By definition, a Richmond Slut would be a resident of a San Francisco neighborhood who compromises principles for personal gain. In context of the indie rock 'n' roll scene, the name suggests the unblushing ability to laud oneself. Yet, at no time would you catch a member of the Richmond Sluts perched on some barstool droning on and on about how bitchin' his band is; or how days of monumental proportions lie ahead for the band; and how the international rock press is all bubbly-mouthed over the band's recently released self-titled debut.

If you're a fan of the Richmond Sluts, don't expect a bombardment of endlessly galling e-mails detailing the band's MP3 chart positions, gig dates, or egomaniacally personal member updates. The gift of graft is lost on the Sluts. The band could give a shit. Conversation with band members reveals a welcome lack of self-aggrandizing hype. They come off like a proper rock band, befittingly fuzzyheaded and with all faculties in imperfect working order.

Nevertheless, the band name isn't exactly rooted in irony.

"We started out in the Richmond district in San Francisco where we were living at the time," deadpans bassist/founder Chris Beltran. He's talking from the San Francisco rehearsal space of the band. "And the story goes that I slept with this girl to get the drum set, and that was our first piece of equipment. It's a true story. Our house in Richmond was basically a little whorehouse with parties and all kinds of shit going on, ya know? The band is basically everything that we were living and doing at the time. That's how it started."

Sluts? Maybe they were once. Now they claim steady girlfriends. Nevertheless, early on Beltran understood the value of spirit over ability, a fact that had many people coming and going in the Sluts camp. It was that attitude that lead him to singer/guitarist/band producer Shea Roberts, whom he met at a party. Roberts and Beltran had similar hairstyles.

"And we found Shea, he was actually a great drummer, still is a great drummer, and he couldn't play guitar. But fuck it, he's got the spirit, you know what I mean? That's perfect. That's exactly what we wanted. At the time Shea really wanted to be a lead singer, and I'm like, nah, 'cause we already had a singer -- our lineup has changed over the last few years. . . ."
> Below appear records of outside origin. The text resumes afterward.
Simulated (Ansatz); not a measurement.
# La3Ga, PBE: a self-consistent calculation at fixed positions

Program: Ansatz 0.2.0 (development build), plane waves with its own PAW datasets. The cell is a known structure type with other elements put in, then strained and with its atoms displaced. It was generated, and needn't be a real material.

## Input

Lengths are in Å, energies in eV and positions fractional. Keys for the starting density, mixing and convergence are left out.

The Sluts' ability -- or willingness -- to respond to interview requests from New Times appeared to be hopeless. It took days and days. This story almost didn't run, in fact. Yet the idea of five guys in a band fiercely loyal to the traditions laid forth by their record collections is alluring. And the same thing that makes the Sluts worthy -- this curiously old-fashioned rock 'n' roll dignity -- could very well be the thing that finishes them off. They don't pretend to be doing PR.

The Sluts loathe the music biz for all the right reasons. The members would, in fact, rather yak about cherished San Francisco drinking holes ("The Orbit Room, because one of my good friends works there and gets us drunk for free.") or why Generation X bassist Tony James was the coolest thing about that band, than bore themselves with career-advancing ploys and such gibberish.

Drummer Bradford Artly (late of Brian Jonestown Massacre) sums up the band's approach to rock 'n' roll with an ideal that recalls the pre-Let It Bleed era of bright and naïve liberation. "I don't pay attention to the business," he says in a drawl that sounds almost narcotic-induced. "I have no idea. I just like to get in the van, ya know? Just show up."

Yet, what makes the Richmond Sluts veritable kingcups in the weed-strewn landscape of underground rock 'n' roll is the band's intrinsic apotheosis of rock 'n' roll composure. And it's nothing to do with a shared fondness for Blondie/Bators bouffants and Carnaby Street get-ups, or the occasional misstep on a rock-cliché land mine. It's more about the imagination and lurking individuality expressed in actions based on musical tastes.

Of course being good at what you do rarely translates into major funding. Most Sluts work day jobs. Or at least pretend to. (Though just-added guitarist Jimmy Sweet makes his living as a staff songwriter for a U.K. publisher.)

"Some of us work, some of us don't," shrugs Beltran. "Girls support some, others have moral support, some have mental support. Personally, I play music, and sometimes I sell a lot of records."

What does that mean, he works at a record store?

"No," he says. "Sometimes I have to sell a lot of my own records."

Still, the Sluts are a damn fine argument against the idea that only real rock 'n' roll bands possess identities based on experience. Together since 1997, the youngish band (all claim to be in their twenties) has managed to update sounds into aberrations of a past breaking through; garish riffs from a distance that resemble the Syndicate of Sound, Brian Jones-era Stones, Ramones and Flamin' Groovies. A racket remarkable in its ability to summon the fuck-you spirit of a lost time, one that passes far beyond the limits of two simple chords working against a third. A glimmering instance of garage-rock pluck and punk tenacity that is perceptive enough to recognize the clichés, have a laugh at them, then fling them back into the rotted heap where they belong.

Listening to the record is kind of a two-way shock; the slab -- albeit raw as fuck -- transcends its categorical shtick (garage rock, trash rock, punk rock, whatever . . .) while at the same time suggesting, sometimes propelling, real personality. In terms of creating a racket peculiar to them, the Sluts break the present mold; they are the contemporary equivocators in the burgeoning and goofball-riddled punk/glam/garage underground.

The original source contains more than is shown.